University of Kent events system

The University of Kent has long needed a centralised system of creating events and displaying them on the main website. So a major piece of work we’ve been engaged with for a while now has been to build an events calendar system.

It will go live on 7th November at www.kent.ac.uk/calendar (currently restricted access)

Because you won’t yet be able to see the system working, I’ve included a few screenshots below. (They also help make this blog post look prettier.) Please do note that the events in the images below are just for testing purposes! So don’t rely on them being accurate until you seen the actual live system up and running at www.kent.ac.uk/calendar

The main calendar page. Notice the calendar view to the right, and the category listing to allow users to filter the event types they see.

Centralised and federated

A key feature of the new system is that it will allow users to add their own events to display on their own calendar sites, as well as submitting those events for inclusion in the central university events calendar. Once events have been created, approved, and marked for publishing, they then appear on the appropriate calendar on the university website. This could be on the central /calendar site, on a departmental site, or both. This is important, because for the first time users around the university will be able to manage their own events while allowing them to be easily reused elsewhere on the website.

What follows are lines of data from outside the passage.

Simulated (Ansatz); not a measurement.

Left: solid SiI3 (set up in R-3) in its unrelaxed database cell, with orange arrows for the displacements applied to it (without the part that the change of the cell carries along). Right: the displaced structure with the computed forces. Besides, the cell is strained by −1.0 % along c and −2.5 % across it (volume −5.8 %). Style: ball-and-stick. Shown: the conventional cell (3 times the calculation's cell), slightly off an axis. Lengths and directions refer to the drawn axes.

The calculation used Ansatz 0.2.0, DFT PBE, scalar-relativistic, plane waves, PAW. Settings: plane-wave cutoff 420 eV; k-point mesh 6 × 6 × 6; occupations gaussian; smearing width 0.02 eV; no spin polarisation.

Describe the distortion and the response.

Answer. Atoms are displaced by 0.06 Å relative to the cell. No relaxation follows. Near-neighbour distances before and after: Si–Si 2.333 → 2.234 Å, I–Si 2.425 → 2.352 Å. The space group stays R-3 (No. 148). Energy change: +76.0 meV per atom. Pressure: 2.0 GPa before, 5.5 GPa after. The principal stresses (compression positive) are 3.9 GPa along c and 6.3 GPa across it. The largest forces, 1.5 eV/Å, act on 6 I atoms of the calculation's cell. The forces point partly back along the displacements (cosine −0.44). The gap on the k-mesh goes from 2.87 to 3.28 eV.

An event detail page. This is just a test event, so admittedly the details are a bit sparse. But you get the general idea.

Blogging events?

Some of you might be thinking “I have a wordpress blog and that has a really nice events plugin”, etc, etc. Good for you. Well, we did consider that as an option, but while such plugins are great, they just didn’t allow the power and flexibility we wanted for this product. In particular, they typically lack the ability to have a range of events calendars for separate centres and departments at the university, each of which could offer up event suggestions to the central university events calendar. WordPress-like events plugins work really well for small-scale, localised requirements, but less well across an entire organisation.

Sharepoint administration

The centralised/federated requirement entailed a relatively rich permissions system for administering and creating events. One which would know as soon as you log in who you are and what group, team, department you’re in, and would control the level of access you have for creating and approving events.

This got us to thinking about Microsoft Sharepoint. It’s used across the university as an intranet and document sharing tool. It integrates with our managed desktop PCs so it knows who you are and what you do. In fact it already has a bunch of powerful permissions and workflow tools and settings built in. What if we were to use that as the admin area for creating and managing events?

What indeed. After a few weeks’ playing around with the intricacies of Sharepoint, RDFa, SPARQL, ARC, our own Pantheon publishing framework, and a range of other technologies, we decided that it would work! So started a phase of agile development (more on this below) to produce a Sharepoint-based admin interface and a Pantheon-based frontend interface.

Sharepoint main calendar admin screen. After an event has been created, you can click on it in the calendar to view or edit its details.

Slurp!

We decided after some initial testing and trials that the best way to hook up Sharepoint with Pantheon was to build an intermediary system which pulls data out of Sharepoint and put it into a relational database – in this case MySQL. We gave this intermediary the not unimaginative title of “The Slurper“. The Pantheon frontend code would then use the MySQL db as its data source directly. Nginx caching would then help sort out any performance issues that might arise from using direct db calls.

The slurper was actually key to the whole process because it had to be lightweight enough to run very frequently (every minute) to allow the frontend event listings to keep up to date with backend edits. Obviously with potentially thousands of events in Sharepoint, it just wouldn’t be practical to pull out every single event every minute into a database without slowing Sharepoint down for all the other tasks it has to perform in our organisation. The trick then was to make sure the only events to get pulled out would be those that had been added, deleted, or modified since the last update a minute ago. Also, in case a lot of events got added simultaneously the slurper was throttled to pulling 10 events a minute. Although this means it might get behind when lots of new events are added, it should still catch up with itself fairly quickly, and it would never put unrealistic demands on Sharepoint.

Agile scrums

I mentioned the term agile development above. I really don’t want to go into the details of agile methodologies here, but I do want to mention it briefly because I feel it was important to the development process for the events calendar and what I feel is its overall positive outcome.

Suffice it to say that the events calendar product was our first foray into the world of an agile project management methodology – specifically Scrum (or perhaps more accurately Scrum-but). The idea is that we work not on projects but on products; we work in very carefully timeboxed two-week sprints; and we work with the aim that at the end of each sprint we deliver the most important new features of the product at that time.

Although we were learning a lot as we were going along, the end result is I think a much more efficient process of producing and maintaining a product. Agile does not mean easy. It does not mean “make cool stuff up as you go along”. It’s a very tightly controlled and transparent approach. But it works very well when done properly, and you have good buy-in from your customers.

Future plans

The initial deployment of the events calendar will be relatively limited in scope. Once we’re more confident that it’s all working well and – most importantly – easy for people to use, it’ll start to get opened up to a wider audience. As with all products developed in an agile framework, they are never fully completed, and development on the product is always ongoing.